A Los Angeles man who used other people's wi-fi networks to send thousands of unsolicited adult-themed e-mails from his car pleaded guilty to a single felony Monday, in what prosecutors say is the first criminal conviction under the federal CAN-SPAM Act.
In a plea agreement with prosecutors, Nicholas Tombros, 37, faces a likely sentencing range stretching from probation to six months in custody, assuming he has no prior criminal convictions. Sentencing is set for December 27th.
Tombros drove around the Los Angeles beachfront suburb of Venice with a laptop and a wi-fi antenna sniffing out unsecured residential access points, which he then used to send thousands of untraceable spam messages advertising pornography sites.
An FBI spokesperson said earlier this month that Tombros obtained the e-mail addresses from a credit card aggregation company where he used to work, but officials have not revealed how they caught the spammer.

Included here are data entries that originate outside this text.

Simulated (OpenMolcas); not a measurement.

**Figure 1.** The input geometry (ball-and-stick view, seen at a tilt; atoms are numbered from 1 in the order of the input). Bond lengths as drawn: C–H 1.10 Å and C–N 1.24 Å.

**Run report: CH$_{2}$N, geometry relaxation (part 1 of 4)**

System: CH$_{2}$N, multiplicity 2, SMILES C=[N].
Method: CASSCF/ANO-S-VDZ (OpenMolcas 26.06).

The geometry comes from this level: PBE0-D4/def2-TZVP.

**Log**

The CAN-SPAM Act, which took effect January 1st, doesn't criminalize unsolicited bulk commercial e-mail, but it does prohibit most of the deceptive practices used by spammers. Tombros was charged under a provision that prohibits breaking into someone else's computer to send spam. Also outlawed is the practice of deliberately crafting spammy messages to disguise the origin; materially falsifying the headers in spam; spamming from five or more e-mail accounts established under fake names; or hijacking five or more IP addresses and spamming from them.
A first-time violator face up to one year in federal stir for a small-time operation-- three years if he or she meets one of several minimum standards of bad behavior, like leading a spam gang of at least three people, sending over 2,500 messages in one day, or using 10 or more falsely-registered domain names.
Assistant U.S. attorney Wesley Hsu, who prosecuted Tombros, says he believes the spammer is the first to be convicted under CAN SPAM. "It is my understanding that it is, in fact, the first," said Hsu.
But even without the spam-fighting legislation, Tombros' drive-by spamming technique would likely have put him afoul of existing computer crime laws, said David Sorkin, an associate professor at the John Marshall Law School. "It sound to me like this could very well have been prosecuted under other statutes."
The Tombros case is one of a handful of wireless hacking convictions federal prosecutors reeled in this year. In June, a Maryland man with a grudge against a Connecticut-based patent firm pleaded guilty to using unsecured wireless networks at homes and businesses in the Washington D.C. area to penetrate the company's computers and deliver anonymous threats and extortion demands.
The same month, two Michigan men, Brian Salcedo and Adam Botbyl, pleaded guilty to conspiracy charges stemming from a scheme to steal credit card numbers from the Lowe's home improvement chain through an unsecured wi-fi network at a suburban Detroit store. A third man later pleaded guilty to a misdemeanor for using the same access point to check his e-mail.